Most Limits are Self-Imposed

I ask new clients to complete a series of reflective questions before we begin our work together. Some questions are about the coaching relationship: “What approaches encourage or motivate you?” Others about the client’s life: “What are you proud of?” or “What has been your biggest disappointment?” or “If you could change one thing about your life so far, what would that be and why?”

 One of the most important questions I ask is “What is your most common self-limiting behavior?”

I ask this question because I find that most of the limits we place on ourselves are self-imposed ones. That’s true of my clients, and that’s also true of my own life.

Yet we often don’t realize that we are holding ourselves back. In her book Now What? 90 Days to a New Direction, coach Laura Berman Fortgang notes that these limits may not appear to be self-imposed because “they are so well-integrated into your life that the lines [between externally-imposed limits and self-imposed ones] have become blurred.” Clients sometimes comment that until I posed that question, they had not really stopped to consider how they limited themselves.

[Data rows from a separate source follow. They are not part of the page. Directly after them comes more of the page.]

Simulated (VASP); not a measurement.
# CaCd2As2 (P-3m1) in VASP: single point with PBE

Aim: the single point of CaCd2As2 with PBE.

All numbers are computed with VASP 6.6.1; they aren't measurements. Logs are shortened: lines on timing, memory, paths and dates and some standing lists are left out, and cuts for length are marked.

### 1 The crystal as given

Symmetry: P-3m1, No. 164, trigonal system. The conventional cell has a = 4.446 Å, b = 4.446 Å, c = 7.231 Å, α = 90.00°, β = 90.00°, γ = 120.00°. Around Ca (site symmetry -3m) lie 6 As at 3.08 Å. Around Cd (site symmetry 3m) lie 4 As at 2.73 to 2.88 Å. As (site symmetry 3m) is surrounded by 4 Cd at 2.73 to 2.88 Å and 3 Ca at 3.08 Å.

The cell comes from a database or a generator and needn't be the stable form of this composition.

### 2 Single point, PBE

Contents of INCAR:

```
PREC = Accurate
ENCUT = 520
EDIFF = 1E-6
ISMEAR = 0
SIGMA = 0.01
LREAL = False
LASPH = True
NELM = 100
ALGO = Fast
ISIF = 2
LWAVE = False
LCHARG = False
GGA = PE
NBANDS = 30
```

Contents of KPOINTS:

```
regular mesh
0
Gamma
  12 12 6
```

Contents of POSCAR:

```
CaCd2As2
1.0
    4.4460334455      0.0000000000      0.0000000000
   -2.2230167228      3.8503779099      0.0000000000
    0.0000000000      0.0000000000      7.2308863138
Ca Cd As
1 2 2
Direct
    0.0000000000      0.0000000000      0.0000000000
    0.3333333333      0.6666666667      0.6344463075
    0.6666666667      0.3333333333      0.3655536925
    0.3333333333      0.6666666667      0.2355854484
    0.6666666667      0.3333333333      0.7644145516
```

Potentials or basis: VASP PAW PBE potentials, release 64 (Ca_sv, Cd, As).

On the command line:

 The answers that clients give to that question vary. Many people say it’s procrastination in one form or another—not starting something, not finishing something or engaging in endless revision and polishing. Some let general feelings of distrust or resentment stop them from moving forward. Some people get paralyzed by the belief that they “just don’t have what it takes” to achieve something. They believe they aren’t smart enough or good enough.

Our self-limiting behaviors are usually rooted in fear: fear of failure, of humiliation, of isolation, of the loss of a sense of belonging.

In her book, Playing Big, leadership coach Tara Mohr calls these self-limiting behaviors “hiding.” She says that we use these behaviors to convince ourselves that we are moving forward in the most diligent way we can” even as we avoid stepping into bigger roles. Through these hiding or self-limiting behaviors, Mohr says, we can “put off the scary work of stepping into our roles as leaders, creators, and change agents.”

Throughout the coaching process, I try to help clients become more aware of when they are limiting themselves, and we use a variety of tools to help them overcome the anxiety and fear that are at the roots of self-imposed limits.

What about you? How do you limit yourself in ways that keep you from doing the things you want to do with your life?